Ducks and Rabbits

Let us say I draw a rabbit on a blackboard.  You say, “There’s a rabbit.”  In reality there is nothing at all on the blackboard except the simple line…You see only my chalk line this line limits the content.  It says what space is within the picture and what is outside.

                                                                                                 -Rollo May

What is the content of these contours?

What is the content of these contours?

The lines we draw delineate boundaries on multiple levels. Yet contours constantly change, even a slight shift in one’s visual perspective realigns the configuration of edges, lighting adjustments soften some contours while sharpening others, and physical contours erode and accumulate, tighten and sag, ebb and flow over time. Contours and the content they delimit transform in response to changing contexts, time’s passage, and lines of sight.

Rivers flow in life sustaining lines. Their contours define basins and watersheds. Rivers are the archetypes of change, their contents drawn downstream by the unyielding force of gravity, their banks perpetually shifting in response to natural phenomena and human interventions.

How we see rivers informs the laws, policies, and agreements drafted in courtrooms, at conference tables, and in congressional chambers. These lines of text, in turn, determine how rivers are managed, effectively shaping the future of cultures, economics, and ecologies.

Anyone who has ever taken a drawing class knows how hard it is to draw lines that accurately record what you see. This activity seems so direct but is often an elusive and confounding practice. Drawing requires relational thinking, every value is based on surrounding values and the scale and position of every line is dependent upon its relationship to all other lines.

Representing the true character of observed contours requires shedding assumptions and conceptions about how things look. For example, we tend to exaggerate transitions when contours change direction, have trouble discerning if perspectival diagonals are angling up or down, sharpen the edges of ellipses, the list goes on. Drawing reveals how hard it is to accurately translate what you see, to draw each part in relation to the whole.

This process is made even more challenging by the dynamic nature of observation. Eyes constantly blink and refocus, each eye has a slightly different perspective, and our entire perspective must shift as we look up at our subject and back down at the page.

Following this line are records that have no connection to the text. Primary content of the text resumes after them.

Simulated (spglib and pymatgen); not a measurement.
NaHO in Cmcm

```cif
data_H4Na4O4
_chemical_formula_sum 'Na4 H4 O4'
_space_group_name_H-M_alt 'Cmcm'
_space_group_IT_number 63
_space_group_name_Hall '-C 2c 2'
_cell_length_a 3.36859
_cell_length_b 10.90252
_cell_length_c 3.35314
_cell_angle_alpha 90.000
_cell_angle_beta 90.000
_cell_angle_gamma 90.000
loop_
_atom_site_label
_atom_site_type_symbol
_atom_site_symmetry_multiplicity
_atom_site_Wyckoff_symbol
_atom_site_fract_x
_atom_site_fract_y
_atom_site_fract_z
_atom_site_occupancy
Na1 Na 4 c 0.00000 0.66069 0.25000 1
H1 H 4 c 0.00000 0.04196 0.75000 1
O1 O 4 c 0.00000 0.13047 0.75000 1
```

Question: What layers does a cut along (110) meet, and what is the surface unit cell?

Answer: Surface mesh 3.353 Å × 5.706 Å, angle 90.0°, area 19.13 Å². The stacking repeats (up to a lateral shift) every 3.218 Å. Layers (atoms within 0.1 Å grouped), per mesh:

While this quote is overused, Heraclitus incisively expresses the active interplay between experience and perception:

No man ever steps in the same river twice, for it's not the same river and he's not the same man.

The currents of change keep us vital. Seeing both the rabbits and ducks (so to speak) requires active focusing and refocusing, an ability to see more than one perspective at once. Actively observing how contours create content ensures that our perspectives do not stagnate over time. Relational thinking is the key to making an accurate drawing and defining the contours of policies that will responsively define the future of ecosystems.